The Bank of Ghana (BoG) has publicly disclosed for the first time the precise source of the bulk of the accounting cost generated by its Domestic Gold Purchase Programme (DGPP), revealing that the overwhelming majority of what critics have labelled a programme “loss” arises from a single exchange rate accounting convention rather than operational inefficiency or financial mismanagement.
Speaking on TV3’s Key Points programme on Saturday, May 2, 2026, Gershon Kudjo Agbledzorwu, Head of the Financial Markets Department at the Bank, confirmed that approximately 83 percent of the total DGPP cost is attributable to the gap between the forex bureau exchange rate used to pay miners and the Bank of Ghana’s official exchange rate used to record the transaction on its books. “About 83 percent of the cost was due to conversion from the forex bureau rate to the BoG official rate,” he stated.
The mechanics of this cost structure are embedded in the programme’s design. When the Bank purchases gold from small-scale and artisanal miners, payment is made in cedis at the prevailing forex bureau rate, which trades at a premium to the BoG’s official rate. The transaction is then recorded on the central bank’s balance sheet at the official rate. The spread between these two figures registers as an accounting cost differential at the point of each purchase, even though no funds leave the reserve system.
Agbledzorwu confirmed this design is deliberate, not incidental. The forex bureau rate is used as a policy incentive to encourage miners to route gold through the formal domestic market rather than sell to unlicensed foreign buyers or smuggling networks. The accounting cost is therefore the measurable price of sustaining that incentive structure and keeping artisanal gold output within the regulated supply chain.
The Bank further disclosed that the cedi’s sharp appreciation in 2025, which reached approximately 41 percent against the US dollar, materially amplified this cost. As the currency strengthened, the divergence between the forex bureau rate and the official rate widened, inflating the recorded cost differential beyond levels the programme’s original design had anticipated. This dynamic explains a significant portion of the jump in DGPP costs from GH¢5.66 billion in 2024 to GH¢9.05 billion in 2025.

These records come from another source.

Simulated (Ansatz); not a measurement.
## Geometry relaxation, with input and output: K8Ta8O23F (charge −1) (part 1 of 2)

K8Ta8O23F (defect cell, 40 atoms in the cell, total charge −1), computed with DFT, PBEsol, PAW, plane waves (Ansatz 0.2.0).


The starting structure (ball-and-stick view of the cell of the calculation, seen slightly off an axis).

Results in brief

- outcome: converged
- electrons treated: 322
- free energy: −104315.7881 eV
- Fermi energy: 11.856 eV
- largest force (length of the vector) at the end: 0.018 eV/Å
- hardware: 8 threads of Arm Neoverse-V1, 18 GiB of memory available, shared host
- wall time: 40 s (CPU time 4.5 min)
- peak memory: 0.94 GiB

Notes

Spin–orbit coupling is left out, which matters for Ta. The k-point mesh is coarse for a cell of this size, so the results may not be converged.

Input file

The disclosure adds granular technical clarity to a debate that has generated considerable public and political attention since the Bank released its 2025 audited financial statements on April 30, 2026. As previously reported by NewsGhana, the central bank recorded a net loss of GH¢15.63 billion for 2025, with the DGPP cost forming the second largest single contributor after the cost of open market operations. Officials have consistently maintained that both figures represent deliberate policy expenditures rather than failures of institutional management.
An independent assessment by a University of Ghana economist cited by Citi News has confirmed the forex bureau versus official rate discrepancy as the key structural driver of the programme’s accounting cost, noting that a moderation of the gap in 2026, following the correction in the cedi, should reduce the cost burden going forward if no new appreciation shock materialises.